Overview

The top-level menu displays the diff status, job ID, creation and completed times, runtime, and data connection.

Columns

The Columns tab displays a table with detailed column and type mappings from the two datasets being diffed, with status indicators for each column comparison (e.g., identical, percentage of values different). This provides a quick way to identify data inconsistencies and prioritize updates.

Primary keys

This tab highlights rows that are unique to the Test dataset in a data diff (“Rows exclusive to Test”). As this identifies rows that exist only in the Test dataset and not in the Main dataset based on the primary key, it flags potential data discrepancies.

The Show filters button allows you to filter these rows by selected column(s).

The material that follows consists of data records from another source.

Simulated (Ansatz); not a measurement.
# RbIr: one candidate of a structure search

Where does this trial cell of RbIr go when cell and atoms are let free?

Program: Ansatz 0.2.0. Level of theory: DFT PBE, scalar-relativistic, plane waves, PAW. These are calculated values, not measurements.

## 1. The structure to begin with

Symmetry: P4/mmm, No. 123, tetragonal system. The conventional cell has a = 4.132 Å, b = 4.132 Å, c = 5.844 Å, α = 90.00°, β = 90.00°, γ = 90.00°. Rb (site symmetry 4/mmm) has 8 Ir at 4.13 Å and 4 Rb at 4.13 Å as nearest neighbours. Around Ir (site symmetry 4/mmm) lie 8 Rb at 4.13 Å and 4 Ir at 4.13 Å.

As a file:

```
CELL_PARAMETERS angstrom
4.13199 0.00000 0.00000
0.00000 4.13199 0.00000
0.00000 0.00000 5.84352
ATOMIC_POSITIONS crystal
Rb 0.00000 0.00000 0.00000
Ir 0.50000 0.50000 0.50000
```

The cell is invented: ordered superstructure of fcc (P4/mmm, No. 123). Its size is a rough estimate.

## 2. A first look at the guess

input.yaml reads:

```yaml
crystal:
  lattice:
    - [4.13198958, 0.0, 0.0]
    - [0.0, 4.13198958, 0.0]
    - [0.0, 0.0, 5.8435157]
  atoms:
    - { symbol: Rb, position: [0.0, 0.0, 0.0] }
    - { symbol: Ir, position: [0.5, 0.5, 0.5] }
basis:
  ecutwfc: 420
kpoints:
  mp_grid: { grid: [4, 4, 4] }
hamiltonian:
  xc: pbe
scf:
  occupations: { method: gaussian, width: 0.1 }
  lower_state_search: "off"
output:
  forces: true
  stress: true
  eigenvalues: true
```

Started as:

The Clone diffs and materialize results button allows you to rerun existing data diffs with results materialized in the warehouse, as well as any other desired modifications.

Column Profiles

Column Profiles displays aggregate statistics and distributions including averages, counts, ranges, and histogram charts representing column-level differences.

The Show filters button allows you to adjust chart values by relative (percentage) or absolute numbers.

Values

This tab displays rows where at least one column value differs between the datasets being compared. It is useful for quickly assessing the extent of discrepancies between the two datasets.

The Show filters button enables the following features:

  • Highlight characters: highlight value differences between tables
  • % of difference: filters and displays columns based on the specified percentage range of value differences

Timeline

The Timeline tab is a specialized feature that only appears if the time-series dimension column has been selected. It graphically represents data differences over time to highlight discrepancies. It only displays columns with data differences, and differences are presented as the share of mismatched data (percentage mismatched).

This feature offers enhanced clarity in pinpointing inconsistencies, supports informed decision-making through visual data representation, and increases efficiency in identifying and resolving data-related issues.

The Timeline feature is particularly useful in scenarios where an incremental model is mismanaged, leading to improper backfilling. It allows users to visually track the inconsistencies that arise over time due to the mismanagement. This graphical representation makes it easier to pinpoint the specific time frames where the errors occurred, facilitating a more targeted approach to rectify these issues.

It is also useful in correlating data differences with specific time intervals that coincide with changing data connections. When switching over or stitching together different data connections, there’s often a shift in how data behaves over time. The Timeline graph helps flag the potential impact of the source change on data consistency and integrity.

Downstream Impact

This tab displays all associated BI and data app dependencies, such as dashboards and views, linked to the compared datasets. This helps visually illustrate the impact of data changes on downstream data assets.

Each listed dependency is shown with a link to its lineage diagram within Datafold’s column-level lineage. You can you can filter by tables or columns within tables, or open this view in Data Explorer for further analysis.